The Miami Training Session That Became a Glove Company

The Miami Training Session That Became a Glove Company - Kachi Sports

By Carlos Castillo, Co-Founder, Kachi Gloves.

There's a clean version of the Kachi Gloves origin story — two former MLB pitchers, one Miami academy, premium Japanese leather, a shared vision. That version is true. It's also tidy in a way that the actual story wasn't.

The actual story is five specific conversations between 2021 and 2026, and most of them were about pitching mechanics, not glove construction.

Pitch One — November 2021

Julio Teherán came to the academy to work on his arm slot. He'd finished a rough 2021 with the Tigers — shoulder injury, limited innings — and was looking for whatever was left in the tank at age 30.

I told him his arm angle was too high. It was a three-quarters delivery being over-rotated by a body that had thrown more than 1,300 Major League innings. The shoulder was telling him something. I suggested we drop the angle two or three degrees, reduce the deceleration load, and put that stress somewhere other than the back of his shoulder capsule.

He was skeptical. 2× All-Stars get skeptical when journeyman former-relievers tell them to change anything. We threw long toss for a week. By day four he was throwing three-quarter comfortably, and the elbow-down finish was letting his two-seam bite late instead of cutting flat.

That's when I showed him a different glove.

Pitch Two — The First Glove Conversation

Julio had been using the same retail pitcher's glove pattern for most of his career. It was a good glove — game-legal, standard Japanese-manufacturer construction, two-piece web. Perfectly adequate.

But I'd spent four years in Japan and Taiwan before my 2011 retirement — Fukuoka Daiei Hawks in the NPB, Macoto Cobras and Brother Elephants in the CPBL — and I'd learned that Japanese Kip leather is cut and treated differently when it's destined for the NPB market versus when it's destined for US retail. The same stamp doesn't always mean the same glove. Higher-grade Kip goes to the professional tier in Japan. The retail export tier is a different cut.

I pulled out a glove I'd built for one of my academy pitchers — same leather tier as my NPB gear — and asked him to try it. He flexed it, opened and closed the web, and made the face you make when your wrist tells your brain the thing is 20% lighter than it should be.

He asked where I got it. I told him I made it.

Pitch Three — The Changeup Grip

By the time Julio came back the next offseason, we'd started calling the Miami visits "training camps." He'd thrown most of 2022 in the Atlantic League with the Staten Island FerryHawks, keeping himself sharp for a Mexican League run. The arm was holding up. The cutter was working. The changeup was the next project.

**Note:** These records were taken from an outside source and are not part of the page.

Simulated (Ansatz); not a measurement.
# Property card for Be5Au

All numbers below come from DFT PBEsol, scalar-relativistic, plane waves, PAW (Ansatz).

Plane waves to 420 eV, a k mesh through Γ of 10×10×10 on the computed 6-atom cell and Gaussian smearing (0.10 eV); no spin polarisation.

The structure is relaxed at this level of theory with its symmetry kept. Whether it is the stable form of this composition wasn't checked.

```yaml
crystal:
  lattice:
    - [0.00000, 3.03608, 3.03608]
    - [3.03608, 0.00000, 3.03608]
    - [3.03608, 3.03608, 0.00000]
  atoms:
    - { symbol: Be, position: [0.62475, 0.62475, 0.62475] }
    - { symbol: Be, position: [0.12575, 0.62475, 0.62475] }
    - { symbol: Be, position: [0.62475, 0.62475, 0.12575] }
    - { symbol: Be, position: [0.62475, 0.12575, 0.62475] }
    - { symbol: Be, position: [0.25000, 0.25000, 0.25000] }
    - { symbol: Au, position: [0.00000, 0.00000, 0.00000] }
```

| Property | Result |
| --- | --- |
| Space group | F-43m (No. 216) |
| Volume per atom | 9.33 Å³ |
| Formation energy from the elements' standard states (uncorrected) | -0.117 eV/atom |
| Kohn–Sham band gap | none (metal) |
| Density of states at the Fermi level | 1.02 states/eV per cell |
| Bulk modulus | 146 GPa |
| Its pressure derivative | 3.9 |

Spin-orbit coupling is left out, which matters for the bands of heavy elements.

His changeup had always been a two-seam orientation with the horseshoe pointed away from his release. Standard deception grip. I told him to move it a quarter-inch deeper into his palm and angle the middle finger pressure toward the inside seam. He asked why. I said because his slower heartbeat at 31 was going to slow the arm action just enough to telegraph the grip, and hiding the ball deeper in the hand would buy him two-tenths of a second of deception.

He tried it. Threw it in a bullpen in front of three academy coaches and a couple of kids who'd stuck around to watch. The pitch dropped six inches off the glove-side break it used to have. He made us do it three more times because he didn't believe it the first time.

The next year, he made the 2023 Brewers rotation.

Pitch Four — The Cutter

I'd been pushing the cutter for two offseasons. Julio resisted because his two-seam was still working, and because every retired pitcher who tells a 2× All-Star to add a pitch is essentially asking him to bet his career on an intuition.

But by 2023, he was working harder for every out. Hitters had three years of film on his two-seam-changeup mix. The cutter was going to be either a third pitch or a bridge pitch between the two-seamer and the slider.

I showed him the grip my old catching coach in Japan had taught me — more of a two-seam cutter than a traditional one, with the ball canted slightly off-axis at release. First week, he couldn't find the plate. Second week, it was 87 mph with late armside run. By the third bullpen, he was commanding it to both sides.

He used it in the 2025 WBC qualifier against Brazil — 6 scoreless innings, a no-hitter through five. The cutter was the pitch he got the bunt-single guy out on.

Pitch Five — March 2026

Julio was supposed to start against Canada in the first round of the 2026 World Baseball Classic. He warmed up and his shoulder locked up. He'd been carrying the impingement since December. He'd been using a new glove pattern I'd built for him specifically for the WBC — slightly deeper pocket, a tighter closed web for grip concealment, Japanese Kip in a heavier weight for the colder San Juan evenings. He never got to throw a pitch in it.

Five days later, after Colombia's win over Panama, he recorded a retirement video in Spanish and closed out fourteen years of professional baseball. I watched it from Miami. An hour after it went live, he texted me:

"Tenemos mucho que hacer en el academia."

("We have a lot of work to do at the academy.")

That's the actual origin story. Not five years of glove-company planning. Five offseasons of mechanics work, one retirement, one text message.

What Kachi Gloves Is Now

We're a glove company because two former pitchers — one who pitched in four pro leagues on three continents, one who was a 2× All-Star and tied Warren Spahn with six consecutive Atlanta Opening Day starts — decided that the pro-grade glove market had forgotten who it was supposed to serve.

That's the product. The story that got us here is just the background for it.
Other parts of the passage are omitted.